By Carla Ching
Directed by Ed Sylvanus Iskandar
Reviewed by David Roberts
Theatre Reviews Limited
With a nod (intentional/unintentional) to the genre of disillusioned youth represented by Kenneth Lonergan’s 1996 “This Is Our Youth,” Carla Ching’s “Nomad Motel” currently running at Atlantic Theater Company Stage 2 dives headlong into the lives of a triangle of vagabond California youth yearning to belatedly separate and individuate from adults who have been less than successful in providing safe and secure environments and unconditional-nonjudgmental love.
Alix (a languid and defeated Molly Griggs) and her mother Fiona (an equivocating and frenzied Samantha Mathis) are kicked out from pay-by-the-day motels for not meeting payment. Mason (a charming and sensitive Christopher Larkin) is an undocumented Asian teenager living in fear of being deported and equally fearful of his domineering father James (a strident and cagey Andrew Pang) who lives and works in China or Japan or wherever his special brand of “making collections” might take him. And Alix’s ex-boyfriend Oscar (a spirited and flawed Ian Duff) is homeless, having recently lived in a group home, and most recently kicked out of his new girlfriend Lila’s place. Three lost children and two ineffective adults at odds with visions of the future.

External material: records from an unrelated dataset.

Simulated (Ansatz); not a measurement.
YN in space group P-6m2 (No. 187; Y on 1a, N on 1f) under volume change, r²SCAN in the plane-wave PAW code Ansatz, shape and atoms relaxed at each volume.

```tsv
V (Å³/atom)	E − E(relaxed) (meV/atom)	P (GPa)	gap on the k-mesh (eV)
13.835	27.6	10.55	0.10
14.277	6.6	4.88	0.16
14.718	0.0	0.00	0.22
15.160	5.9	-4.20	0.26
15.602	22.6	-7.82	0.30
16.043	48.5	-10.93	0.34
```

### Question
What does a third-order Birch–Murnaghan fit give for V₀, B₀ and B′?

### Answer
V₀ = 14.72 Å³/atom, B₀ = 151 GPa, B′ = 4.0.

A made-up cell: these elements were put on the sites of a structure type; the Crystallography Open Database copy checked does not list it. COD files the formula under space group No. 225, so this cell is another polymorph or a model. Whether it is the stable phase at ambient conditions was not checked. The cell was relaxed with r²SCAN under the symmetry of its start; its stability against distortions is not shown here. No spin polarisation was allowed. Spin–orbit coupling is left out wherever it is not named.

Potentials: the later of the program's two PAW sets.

The two teenagers meet obstacle after obstacle in their efforts to move forward with their lives, and many of those obstacles are of their own making. Alix’s skipping weeks of school results in grades that do not allow her to matriculate at Pratt in New York City. Instead, she plans to follow Oscar there – plans that “go astray.” Mason (and Oscar) face the ravages of racism, and Mason battles unsuccessfully with his overbearing (and abusive) father James and sees no future in accepting financial support and housing as the expense of his physical and emotional health (Mason suffers from severe anxiety attacks).
Throughout the play, Mason nurtures a baby bird he finds and brings into the house his father provides for him “to save it.” Mason cradles the bird and changes the dressing on her wing – he’s convinced the bird is female. The bird is an obvious trope for the brokenness shared by Mason and Alix and their need to be set free from their current impairments and entrapments. After discovering their love for one another, and after cradling one another and mending each other’s brokenness, it is time to run. Although this provides a modicum of catharsis, playwright Carla Ching takes too long to reach that resolution.
Under Ed Sylvanus Iskandar’s lackluster direction, the cast – with obvious commitment to the script – cannot overcome competing with one cliché after another and Carla Ching’s less than fully developed characters. Additionally, both playwright and director make some odd choices. For example, in an early conversation between Mason and his father, James undresses and, instead of putting on a bathrobe as the script suggests, sits in his underwear throughout the call. Also, instead of allowing Fiona’s and James’s faults to reveal themselves over time, both characters are treated heavy-handedly.
There is nothing new in “Nomad Motel” and the important themes the play shrouds are ineffectively and weakly developed. The young actors give the play their very best and cannot be held accountable for “Nomad Motel’s” wandering off course.